RE: Re: Fwd: Technical Writing - What's the catch?

Subject: RE: Re: Fwd: Technical Writing - What's the catch?
From: "Radhika R Shankar" <rshankar -at- austin -dot- utexas -dot- edu>
To: "TECHWR-L" <techwr-l -at- lists -dot- techwr-l -dot- com>
Date: Thu, 31 Mar 2005 14:39:17 -0600


How would describe it when the documentation is for hardware where the
concept is developed in the US and the product is manufactured in Taiwan
and the documentation is done in India? I would say that cost is the
bottom line.

Radhika Shankar
rshankar -at- austin -dot- utexas -dot- edu

-----Original Message-----
From: bounce-techwr-l-211929 -at- lists -dot- techwr-l -dot- com
[mailto:bounce-techwr-l-211929 -at- lists -dot- techwr-l -dot- com] On Behalf Of Susan W.
Gallagher
Sent: Thursday, March 31, 2005 12:10 PM
To: TECHWR-L
Cc: TECHWR-L
Subject: Re: Re: Fwd: Technical Writing - What's the catch?

>
> Guy K. Haas commented:
>
> [Sue points out that TW jobs go to India because the cost is less...]
>
> I agree with most of that, with one addition: when the code is being
> developed in India, having the writing done by people who sit among
> the programmers CAN be superior to having it done by more-practiced
people half a world away...

I absolutely agree here; it is always easier to write about software
when you have direct contact with the development staff. The ability to
ask one question based on another, to evesdrop in the hallways, and to
"do lunch" with the devs often allows a writer to capture nuances that
can easily be missed in a distance relationship.

And that starts me wondering whether, in cases where the entire
development effort has been offshored, there is less of an eagle-eye on
the bottom line and more opportunity for innovation and improvement. One
would hope so, but the view from my particular trenches indicates that,
for most of these projects, economic considerations trump all.

>...More than a dictionary is called for, though. There is a field of
>study termed in the U.S. "English as Second Language (ESL)." It uses
>the tools of linguistics as well as grammar and vocabulary to improve
>the idiom of persons who were not taught English by Americans (or
Brits or Aussies or Kiwis)...

Thanks for providing this insight as well, Guy. Is there an online
source for this type of study or does it require personal instruction?
I'd be interested to learn what techniques you use to improve your
remote teams.

-Sue Gallagher
(and this time, I remembered to click "Reply All"!!! <g>)
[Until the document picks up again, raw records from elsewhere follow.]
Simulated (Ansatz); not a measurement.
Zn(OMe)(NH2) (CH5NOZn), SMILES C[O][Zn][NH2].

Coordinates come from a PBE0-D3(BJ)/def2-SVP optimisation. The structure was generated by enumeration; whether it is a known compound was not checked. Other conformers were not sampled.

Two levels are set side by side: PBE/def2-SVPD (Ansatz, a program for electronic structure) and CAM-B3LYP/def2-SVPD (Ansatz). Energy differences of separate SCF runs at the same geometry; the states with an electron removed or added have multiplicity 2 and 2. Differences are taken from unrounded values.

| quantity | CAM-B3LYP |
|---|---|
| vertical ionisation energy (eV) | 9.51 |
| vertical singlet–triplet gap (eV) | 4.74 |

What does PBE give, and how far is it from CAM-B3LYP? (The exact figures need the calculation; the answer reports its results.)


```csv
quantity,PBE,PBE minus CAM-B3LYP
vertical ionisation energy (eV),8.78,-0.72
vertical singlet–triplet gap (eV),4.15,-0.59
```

^^^^^^^^^^^^^^^^^^^^^^^^^^^^^^^^^^^^^^^^^^^^^^^^^^^^^^^^^

WEBWORKS FINALDRAFT - EDIT AND REVIEW, REDEFINED
Accelerate the document lifecycle with full online discussions and unique feedback-management capabilities. Unlimited, efficient reviews for Word
and FrameMaker authors. Live, online demo:
http://www.webworks.com/techwr-l

---
You are currently subscribed to techwr-l as:
archiver -at- techwr-l -dot- com
To unsubscribe send a blank email to leave-techwr-l-obscured -at- lists -dot- techwr-l -dot- com
Send administrative questions to lisa -at- techwr-l -dot- com -dot- Visit
http://www.techwr-l.com/techwhirl/ for more resources and info.



Follow-Ups:

Previous by Author: RE: HTML v. PDF
Next by Author: Technical Writing - What's the catch?
Previous by Thread: Re: Re: Fwd: Technical Writing - What's the catch?
Next by Thread: RE: Re: Fwd: Technical Writing - What's the catch?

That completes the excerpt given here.